Washington Media Drop The Charade Over Their Annual Dinner — Now They Want You To Know How Corrupt They Are
There’s something truly awe-inspiring about the Washington media’s resumption of the annual White House Correspondents’ Association dinner in all its tacky, wince-worthy depravity. It’s as if they hadn’t spent the last several years pretending to have gone through a profound reckoning, acknowledging it as a decadent and unnecessary affair that bred suspicion of journalists being too in bed, literally, with the people they’re supposed to be holding accountable on behalf of the public.
All it took was one election to go the media’s way, and boy, did that farce end fast.

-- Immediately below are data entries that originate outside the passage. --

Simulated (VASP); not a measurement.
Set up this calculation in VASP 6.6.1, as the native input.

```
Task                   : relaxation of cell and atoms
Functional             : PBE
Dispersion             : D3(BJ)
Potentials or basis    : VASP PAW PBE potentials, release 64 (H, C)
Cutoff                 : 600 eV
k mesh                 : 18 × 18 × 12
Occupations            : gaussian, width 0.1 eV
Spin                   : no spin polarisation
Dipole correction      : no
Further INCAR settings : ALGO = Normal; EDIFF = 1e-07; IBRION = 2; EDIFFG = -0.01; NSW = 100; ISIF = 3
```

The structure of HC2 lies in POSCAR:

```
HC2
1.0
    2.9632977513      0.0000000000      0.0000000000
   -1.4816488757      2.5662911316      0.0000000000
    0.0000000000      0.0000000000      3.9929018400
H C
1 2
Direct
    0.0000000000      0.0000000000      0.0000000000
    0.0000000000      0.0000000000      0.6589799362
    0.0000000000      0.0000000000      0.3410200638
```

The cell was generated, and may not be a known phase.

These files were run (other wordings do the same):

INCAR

CNN ran a promo for its coverage of the event, referring to the dinner as “the unforgettable, star-studded event.” The flashy spot featured clips of the channel’s anchors in pricey formal wear, posing for photos with celebrities on a red carpet, beaming in their most pathetic environment.
It was just six years ago that the very same CNN made a big statement about its “commitment to the health and longevity of a free press” by foregoing the usual celebrity guests at its reserved table and instead inviting journalism students. It was “Make A Wish,” but with a heaping of self-reverence.
During that same time, NPR ran a segment titled “Journalists Reconsider Purpose Of The White House Correspondents’ Dinner,” though the reconsidering of the event was something that happened every single year — the media would take a week in the beauty of springtime to party it up with celebrities (mostly B- and C-List) and highlight their close, personal relationships with government officials. And when it was over, they would take turns lamenting the optics, hand wringing over the possibility that regular readers and viewers might get the wrong idea, a false impression that the media were more or less just an extension of Washington rather than a means for the public to keep it in check.
As recently as 2019 — the last year that the event was hosted until 2023 — an article in Politico claimed that the dinner was “shrinking back to the boring awards ceremony journalists claimed to prefer.”
Tom Brokaw was wheeled out yearly to claim that preference. “I don’t think the big press event in Washington should be that kind of glittering event,” he said in 2012, “where the whole talk is about Cristal champagne, taking over the Italian embassy, who had the best party, who got to meet the most people.” The following year, he said, “This is one of the issues that we have to address. What kind of image do we present to the rest of the country? Are we doing their business, or are we just a group of narcissists who are mostly interested in elevating our own profiles?”
But the idea was never wrong, and the impression wasn’t false. The dinner — encased in back-to-back parties — is exactly what it always looked like.
Trump gave the media an excuse to pretend otherwise. But while he’s gone from Washington, they’re back and happier than ever to distinguish themselves from everyone else outside the city. This time, they didn’t suggest otherwise.